Conference Paper:

Queer Desi Flânerie: My Manchester, England, 2005 and 2015

Association of Asian American Studies Annual Conference, 2015

“Contemporary Art, Embodied Mediations, and Queer Transnational Flåneurie” panel

Natasha Bissonauth, Chair


This paper was based on a dissertation paper that has since been revised as a chapter in the book project, Productive Failure: Writing Transnational South Asian Art Histories

Chicago, IL

April 23 - 25, 2015

Contribution to “Contemporary Art, Embodied Mediations, and Queer Transnational Flâneurie” panel.

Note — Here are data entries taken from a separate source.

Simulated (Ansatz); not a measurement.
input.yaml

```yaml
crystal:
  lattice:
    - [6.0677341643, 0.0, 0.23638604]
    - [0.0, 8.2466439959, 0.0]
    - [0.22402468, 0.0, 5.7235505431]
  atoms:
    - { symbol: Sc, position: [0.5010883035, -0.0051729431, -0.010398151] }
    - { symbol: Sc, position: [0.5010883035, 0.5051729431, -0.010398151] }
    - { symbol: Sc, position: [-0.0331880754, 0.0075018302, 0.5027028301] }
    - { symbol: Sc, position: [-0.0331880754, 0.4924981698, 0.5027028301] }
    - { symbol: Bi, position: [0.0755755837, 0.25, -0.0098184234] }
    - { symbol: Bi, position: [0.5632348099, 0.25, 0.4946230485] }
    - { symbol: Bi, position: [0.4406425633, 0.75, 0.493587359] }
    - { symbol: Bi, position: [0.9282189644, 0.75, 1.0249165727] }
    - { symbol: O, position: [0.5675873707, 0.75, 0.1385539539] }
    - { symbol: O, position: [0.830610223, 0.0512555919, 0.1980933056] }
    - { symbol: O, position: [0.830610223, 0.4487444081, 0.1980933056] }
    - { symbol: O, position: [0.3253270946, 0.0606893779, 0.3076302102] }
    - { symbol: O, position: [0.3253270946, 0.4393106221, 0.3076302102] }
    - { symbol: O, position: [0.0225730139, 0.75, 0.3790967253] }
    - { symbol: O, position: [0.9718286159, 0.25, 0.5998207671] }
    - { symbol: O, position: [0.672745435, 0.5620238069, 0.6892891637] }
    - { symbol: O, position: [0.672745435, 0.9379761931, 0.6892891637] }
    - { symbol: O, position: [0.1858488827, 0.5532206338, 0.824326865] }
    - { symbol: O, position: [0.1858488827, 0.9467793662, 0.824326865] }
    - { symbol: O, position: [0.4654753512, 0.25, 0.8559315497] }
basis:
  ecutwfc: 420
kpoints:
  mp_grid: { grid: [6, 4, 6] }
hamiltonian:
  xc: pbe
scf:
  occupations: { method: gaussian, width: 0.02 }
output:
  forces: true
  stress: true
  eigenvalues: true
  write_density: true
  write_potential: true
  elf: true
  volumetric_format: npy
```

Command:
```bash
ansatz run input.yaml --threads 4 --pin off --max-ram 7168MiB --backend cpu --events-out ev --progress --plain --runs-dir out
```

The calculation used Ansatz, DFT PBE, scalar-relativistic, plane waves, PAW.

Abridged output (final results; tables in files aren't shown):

Chaired by Natasha Bissonauth

Abstract:

“This paper interweaves three modes of exploring the city of Manchester in England, where I lived from 2005 to 2008. First, I describe my urban walks in commercialized areas such as Canal Street, the epicenter of the Gay Village, and Curry Mile, so named for its many South Asian restaurants and shops. Secondly, I toggle between descriptions of personal experience and academic prose in the spirit of the scholarship of both self-identified Chicana-lesbian feminist Gloria Anzaldú and queer feminist art historian Amelia Jones. More specifically, I draw on queer and women’s studies scholar Dianne Chisholm’s suggestion that queer urban explorers are perhaps the contemporary legacy of Walter Benjamin’s flâneur and French philosopher Michel de Certeau’s “pedestrian speech acts.” I also consider 19th-century Viennese art historian Alois Rïegl’s theories of haptic images, as well as the applications of the latter of French philosophers Gilles Deleuze and Félix Guattari and film studies scholar Laura Marks to theorize smooth space and haptic visuality. Thirdly, drawing on art historian Aby Warburg’s and Benjamin’s methods, I bring together a constellation of images from Manchester (personal and from the Internet) and from Miami, Florida (where I currently live) that I hope will add another dimension to understanding my Manchester.”